Compact Wilkinsons

Click here to go to our general discussion of Wilkinson power splitters

On this page we describe three different techniques for shrinking the physical layout of a Wilkinson power splitter, but there are probably others we haven't considered so drop us a line if you run across one! We've also plotted the frequency response for each splitter, given a 50% shrink from the classic Wilkinson.

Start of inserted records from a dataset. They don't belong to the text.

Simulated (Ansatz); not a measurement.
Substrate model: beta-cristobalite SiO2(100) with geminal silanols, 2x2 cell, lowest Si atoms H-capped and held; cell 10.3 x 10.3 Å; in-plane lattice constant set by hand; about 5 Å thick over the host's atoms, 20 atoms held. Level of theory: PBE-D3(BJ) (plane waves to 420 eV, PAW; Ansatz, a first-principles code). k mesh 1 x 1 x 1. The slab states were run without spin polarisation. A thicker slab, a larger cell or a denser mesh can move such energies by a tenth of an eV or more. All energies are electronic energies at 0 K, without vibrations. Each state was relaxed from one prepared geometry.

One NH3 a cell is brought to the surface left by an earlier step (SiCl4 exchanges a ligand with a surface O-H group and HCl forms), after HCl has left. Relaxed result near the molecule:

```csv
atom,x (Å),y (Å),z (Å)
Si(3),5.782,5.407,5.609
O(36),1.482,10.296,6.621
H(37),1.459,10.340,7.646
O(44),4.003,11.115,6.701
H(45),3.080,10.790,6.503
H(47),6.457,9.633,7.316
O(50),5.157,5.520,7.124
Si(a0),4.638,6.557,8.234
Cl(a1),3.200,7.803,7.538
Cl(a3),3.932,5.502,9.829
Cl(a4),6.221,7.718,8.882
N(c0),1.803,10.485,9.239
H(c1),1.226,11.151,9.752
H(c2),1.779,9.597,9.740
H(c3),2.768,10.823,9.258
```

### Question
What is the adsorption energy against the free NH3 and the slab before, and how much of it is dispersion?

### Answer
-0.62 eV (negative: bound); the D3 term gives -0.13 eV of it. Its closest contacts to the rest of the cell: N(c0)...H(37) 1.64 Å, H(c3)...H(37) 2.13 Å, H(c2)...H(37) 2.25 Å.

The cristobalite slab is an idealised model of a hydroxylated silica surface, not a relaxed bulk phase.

Compact Wilkinsons make up another class of Wilkinson power splitters. When would you want to use a compact Wilkinson? Suppose you wanted to use a Wilkinson power splitter at 1 GHz. The quarter-wave sections, laid out in microstrip on a soft substrate such as Duroid, would be a couple of inches long. You might not have room for them. Engineers have been trying different ways to shrink the Wilkinson since it was invented in 1960, but there are tradeoffs to each approach.

Example 1: Webb splitter

Update December 2005: this Wilkinson variation was described in a 1981 issue of MicroWaves magazine,which later evolved into Microwaves and RF. The article was titled Power Divider/Combiners: Small Size, Big Specs, authored by Richard C. Webb. Don't bother searching on the MW&RF web site, they haven't made great stuff like this accessible to the teeming masses like we have. It took us some time to find a copy of the original article, but we have it now!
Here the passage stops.